Updated: Mar 3
Tracking users is common on the web.
A web site can search for resources such as images and scripts on domains other than its own. This is called "cross-origin" or "cross-site loading" - and it's what makes the web so powerful. However, this feature also makes it possible to track users from one site to another. The famous cookies stored in the user's browser enable "cross-site tracking" and provide information about user behavior across the web to the owner of the cookie.
Smile, you're under watch !
What about social media?
Nowadays, no one is supposed to be unaware that on Facebook, when we "like" a certain group, follow a certain personality, look at a certain photo, visit a certain website, or go to a certain place, we provide precise information to better reveal our digital identity. Our online behavior allows them to know who we are, what we like. As a result, advertising is targeted to our tastes.

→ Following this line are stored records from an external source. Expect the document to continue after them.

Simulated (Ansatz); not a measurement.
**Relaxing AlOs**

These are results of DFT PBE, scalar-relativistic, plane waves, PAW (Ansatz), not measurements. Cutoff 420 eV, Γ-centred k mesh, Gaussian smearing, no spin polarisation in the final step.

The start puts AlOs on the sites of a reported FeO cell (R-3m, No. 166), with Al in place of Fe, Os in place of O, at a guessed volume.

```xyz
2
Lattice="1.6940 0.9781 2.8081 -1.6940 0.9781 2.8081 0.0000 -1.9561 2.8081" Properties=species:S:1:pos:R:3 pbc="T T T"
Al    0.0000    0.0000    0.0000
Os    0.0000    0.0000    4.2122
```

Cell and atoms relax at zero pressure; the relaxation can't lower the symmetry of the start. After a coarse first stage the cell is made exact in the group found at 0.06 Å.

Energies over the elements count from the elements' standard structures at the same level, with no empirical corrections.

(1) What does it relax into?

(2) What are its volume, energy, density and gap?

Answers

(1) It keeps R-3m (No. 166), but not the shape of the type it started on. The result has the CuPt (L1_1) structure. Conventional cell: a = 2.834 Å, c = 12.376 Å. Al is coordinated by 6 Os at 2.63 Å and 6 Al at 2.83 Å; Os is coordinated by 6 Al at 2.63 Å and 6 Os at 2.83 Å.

If Facebook's system is so effective, it is because it has mastered the collection and sorting of Metadata - the valuable data extracted from all collected data. These metadata allow for even finer analysis; who we are, who we write to, when, and how often. Who our recipients write to and so on.
Getting your hands on these metadata is the gold rush.
Facebook acquired Whatsapp in 2014. This acquisition gave it the metadata of all the users of this communication app, to better scrutinize them.
What is the purpose of collecting all these data?
Many advertisers use Facebook to reach their potential customers in a highly targeted way by advertising on its channels.
Wherefore is advertising on Facebook so effective? Because it exploits users' data, tracking them not only when they are on Facebook, Instagram and Whatsapp (apps bought out by Facebook), but also when they are outside the network, accessing their location, their email, and all kinds of other information that offers a fine analysis of their behavior.
Today, Facebook is one of the most efficient distribution networks in terms of targeted advertising, with an efficient data strategy, which is so much criticized.
Playing with fire, you end up burning your fingers
While the announced changes do not bring anything fundamentally new, they have stirred up emotions among many users, who have decided to stop using Whatsapp to try other more trustworthy apps.
And this even though Whatsapp and Facebook are subject to the privacy shield (https://www.privacyshield.gov/welcome) and the RGDP, two regulatory mechanisms designed to protect the data of the users of these apps.
The lesson of the story?
Facebook suffers from a growing trust deficit among users. The obsession to create the most powerful advertising tool to achieve ambitious financial goals will end up costing the world's most powerful social network a lot.
In reality, other platforms don't do much better in terms of invading the private sphere. And those are (still) going unnoticed by the public.
Once burned, twice shy
We are not victims of these platforms. We are even guilty. Consuming services for free - social networks, messaging, communication tools - necessarily has a cost. And that cost is us, our data, through which we open wide the lair of our intimacy, we reveal who we are and allow malicious forces to manipulate us.
Choosing an app other than whatsapp, if it is free, will not protect us.
To remain in control of your life, of your choices, you must agree to pay for services that guarantee privacy. This is the key to staying in control of technology.